Here's a look at what the $25 billion mortgage settlement announced Thursday will and won't do for current and former homeowners:
Q: Who stands to benefit?
A: Most of the money would go to some homeowners who are underwater, owing more on their loan than their home is worth.
Many are struggling to make their payments and are at risk of foreclosure. Yet because they have no home equity, they've been unable to refinance at a lower rate. For about 1 million underwater homeowners, their loan principal will be cut by an average of $20,000. But more than 90 percent of underwater homeowners won't be helped. Some might be eligible to refinance at a rate of 5.25 percent.
Q: How might the settlement help people avoid foreclosures?

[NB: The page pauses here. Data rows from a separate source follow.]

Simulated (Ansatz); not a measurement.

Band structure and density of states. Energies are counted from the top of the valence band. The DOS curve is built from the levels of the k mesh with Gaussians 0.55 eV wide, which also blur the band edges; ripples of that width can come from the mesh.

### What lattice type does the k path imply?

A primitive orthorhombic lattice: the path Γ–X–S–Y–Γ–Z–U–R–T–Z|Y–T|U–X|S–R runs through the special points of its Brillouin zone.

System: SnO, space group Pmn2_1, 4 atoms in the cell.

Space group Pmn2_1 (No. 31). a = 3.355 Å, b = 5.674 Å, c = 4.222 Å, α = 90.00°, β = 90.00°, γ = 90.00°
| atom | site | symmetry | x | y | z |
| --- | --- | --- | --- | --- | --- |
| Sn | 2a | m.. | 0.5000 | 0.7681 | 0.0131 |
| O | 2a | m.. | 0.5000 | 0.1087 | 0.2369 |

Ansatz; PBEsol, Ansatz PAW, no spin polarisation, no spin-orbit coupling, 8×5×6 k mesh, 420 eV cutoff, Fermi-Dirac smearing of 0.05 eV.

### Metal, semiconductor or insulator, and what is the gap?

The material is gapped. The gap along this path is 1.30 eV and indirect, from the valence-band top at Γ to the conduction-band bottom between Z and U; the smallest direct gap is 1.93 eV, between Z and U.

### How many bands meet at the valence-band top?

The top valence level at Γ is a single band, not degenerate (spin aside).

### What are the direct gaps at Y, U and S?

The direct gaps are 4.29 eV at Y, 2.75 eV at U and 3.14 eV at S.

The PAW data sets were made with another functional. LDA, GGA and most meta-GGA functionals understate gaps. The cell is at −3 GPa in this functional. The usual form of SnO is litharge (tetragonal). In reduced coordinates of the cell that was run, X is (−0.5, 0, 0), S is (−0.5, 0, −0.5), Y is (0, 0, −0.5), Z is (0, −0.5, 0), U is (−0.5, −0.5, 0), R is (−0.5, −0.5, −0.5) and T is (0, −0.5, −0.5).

A: It requires that banks make foreclosure a last resort and bars lenders from foreclosing on a homeowner who is being considered for a loan modification.
Q: Who's eligible?
A: Those whose loans are owned or guaranteed by private lenders. Roughly half the mortgages in the United States -- about 30 million loans -- are owned by private lenders. The other half are owned by government-controlled mortgage giants Fannie Mae and Freddie Mac. Homeowners with these mortgages aren't eligible.
Q: How will the deal help those who unfairly lost their home to foreclosure due to robo-signing?
A: About 750,000 households -- about half who are eligible for aid under the deal -- could get checks for $2,000 if they lost their homes between 2008 and 2011.